Please join the LPE Project and APPEAL for our next informal mentoring session!
When: Friday January 20, 2023 at 4:15 – 5:15pm EST, (UTC-5) via Zoom (link will be provided to accepted registrants)
Registration & Deadline: SIGN UP HERE by Wednesday, Jan. 18 at 12PM ET. Space is limited!
Who: We welcome law students and graduate students interested in law school teaching to join us for a small group discussion with faculty about research interests and career strategies.
Professor Blake Emerson, UCLA School of Law.
Areas of Expertise: administrative law, structural constitutional law, and political theory.

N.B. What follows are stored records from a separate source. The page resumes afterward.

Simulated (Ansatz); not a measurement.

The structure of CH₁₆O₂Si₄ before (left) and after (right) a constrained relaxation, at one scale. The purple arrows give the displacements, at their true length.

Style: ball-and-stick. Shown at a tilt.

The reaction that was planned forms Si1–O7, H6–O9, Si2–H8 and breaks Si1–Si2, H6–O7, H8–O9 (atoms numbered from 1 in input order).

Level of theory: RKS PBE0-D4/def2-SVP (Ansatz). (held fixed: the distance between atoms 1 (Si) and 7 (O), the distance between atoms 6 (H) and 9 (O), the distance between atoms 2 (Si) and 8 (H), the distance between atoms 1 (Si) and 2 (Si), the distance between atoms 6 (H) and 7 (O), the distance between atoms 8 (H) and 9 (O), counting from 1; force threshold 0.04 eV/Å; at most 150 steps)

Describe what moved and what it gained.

Faculty Bio (excerpt): Professor Emerson draws on resources from political theory and American political development to understand the structure and purpose of the regulatory state. He studies questions such as: What role have federal government agencies played in interpreting and implementing civil rights and other fundamental public values? How can legal doctrine ensure that agencies address such significant policy issues in a reasoned and inclusive fashion? In what ways have the diverse institutions of the American state realized, or failed to live up to, democratic principles? Emerson’s book, The Public’s Law: Origins and Architecture of Progressive Democracy (Oxford University Press, 2019), offers a history and theory of democracy in the American administrative state. He has co-authored two reports on federal agency best practices for the Administrative Conference of the United States, and written shorter contributions for Slate, the Notice and Comment Blog, Regulatory Review, and Law and Political Economy Blog.
Professor Michelle Wilde Anderson, Stanford Law School and Doerr School of Sustainability,
Areas of expertise: poverty and inequality, local government law, housing, and environmental justice.
Faculty Bio (excerpt): Professor Anderson combines legal analysis and humanistic reporting to understand and improve city and county governance of low-income urban and rural places. Professor Anderson’s new book, The Fight to Save the Town: Reimagining Discarded America (published by Simon & Schuster in June 2022) focuses on the dismantling and rebuilding of local government in high-poverty communities. Rooted in narrative portraits of urban and rural poverty, the book describes the fallout from decades of cuts to local government amidst rising segregation by income and race.
She has done place-based work focused on the water and infrastructure needs of high-poverty rural communities in the South and Southwest; rural land use challenges in California’s San Joaquin Valley; school reform in Memphis, Tennessee; public bankruptcy and insolvency in Detroit, Stockton, and Puerto Rico; local fiscal crisis and state interventions in Michigan, Pennsylvania, Oregon, and Rhode Island; and poverty in Oregon’s rural timber counties. Her national research has focused on the legal tools (including municipal dissolution, bankruptcy, and receiverships) designed to help city and county governments that are facing high levels of poverty as well as a budget crisis. Across her work, she has worked to understand how the history of racial segregation and ongoing implicit bias against Black, Latinx, and mixed-race neighborhoods/cities affect public investment, service delivery, and housing quality.
Guiding Thought (from Dr. John Haskell, University of Manchester Law):
We all face doors that seem locked in our lives at various moments. Sometimes they are; sometimes it is just a matter of the wrong key. Sometimes it is just that there are other doors we aren’t seeing. But there is always something to do about a situation and often the best way to get unstuck (or to stay unstuck) is to have opportunities to brainstorm with others. We hope these sessions help facilitate everyone to discover more and better choices in their professional and political life journeys.